CJ Hauser

CJ Hauser By Britt Gambino

Gotham teacher C.J. Hauser grew up wearing a sweatshirt emblazed with the phrase, “A Good Place to Grow,” referring to her hometown of Reading, Connecticut. She spent her days hiking in the woods and apple picking, activities one might consider classic offerings of New England.

While C.J. grew up in the idyllic countryside, she decided to move to New York City to pursue her goal of becoming a fiction writer. Perhaps as a consequence of her roots, C.J. has a love/hate relationship with the city. But she found that as she moved deeper and deeper into her beloved borough of Brooklyn, she enjoyed the sense of community and neighborhood vibe. (C.J.’s friends joked that if she kept moving, she would eventually end up living under the Cyclone roller coaster in Coney Island.) But she was never attracted to the pressure cooker intensity one can feel living in a place like New York.

While she was studying at Brooklyn College, C.J. found another kind of home in New York. She interned at a literary agency and then took a full-time position as an assistant to literary “super-agent,” Nicole Aragi. (Aragi runs a one-woman show of a literary agency and has had great success with authors like Jonathan Safran Foer and Junot Diaz.)

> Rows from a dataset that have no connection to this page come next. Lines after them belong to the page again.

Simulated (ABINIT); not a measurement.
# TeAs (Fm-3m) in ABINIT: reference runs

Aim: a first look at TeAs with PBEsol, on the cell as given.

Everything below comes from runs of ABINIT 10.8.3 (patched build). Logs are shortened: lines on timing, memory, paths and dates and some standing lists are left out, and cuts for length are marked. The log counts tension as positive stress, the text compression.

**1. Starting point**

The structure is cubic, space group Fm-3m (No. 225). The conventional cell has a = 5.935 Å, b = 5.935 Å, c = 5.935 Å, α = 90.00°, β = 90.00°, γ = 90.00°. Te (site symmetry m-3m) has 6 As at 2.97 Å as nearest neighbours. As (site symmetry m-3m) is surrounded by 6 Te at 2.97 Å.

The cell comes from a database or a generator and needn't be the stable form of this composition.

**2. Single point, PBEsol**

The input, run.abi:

It was a relief to learn that agents are indeed rooting for great work; there’s no callous marketing scheme, C.J. says. On the flip side of the coin, however, agents and assistants work incredibly long hours at hard, demanding jobs. While it would seem like a fantasy to read all day long, C.J. notes the dream doesn’t quite live up to the reality. “Every day we would read query letters, hoping to find something magical,” she says. Instead, they would uncover pitches that seemed to cater to what the writers believed an agent would want to hear. C.J. assures that “you just have to find the right person” to read your work.

Eventually, it was time for C.J. to return to her roots. She recently tapped into her hometown as inspiration for her first novel, Maritime. “When I started the book,” she says, “I was really focused on place.” Like so many other small towns in America, Reading is changing and becoming more overdeveloped. These sorts of towns used to be cozy; everyone knowing one other. But C.J. points out, “People who live in a place like this are having to deal with unwanted changes.”
Her book takes place in a fictional town in Maine where two women end up for different reasons (one because of deceased parent and the other because her husband is from the town). They meet one another through their jobs at the local newspaper as they begin to uncover town secrets. C.J. calls the book a “second coming of age” story because the women are in their late 20s.

After spending several years in New York, C.J. decided she needed to catch the Metro-North train and head back into the woods. “There’s no rushing or aggression,” she says. “I couldn’t do that anymore.” C.J. and her pet rabbit, Flannery O’Connor, are quite happy there.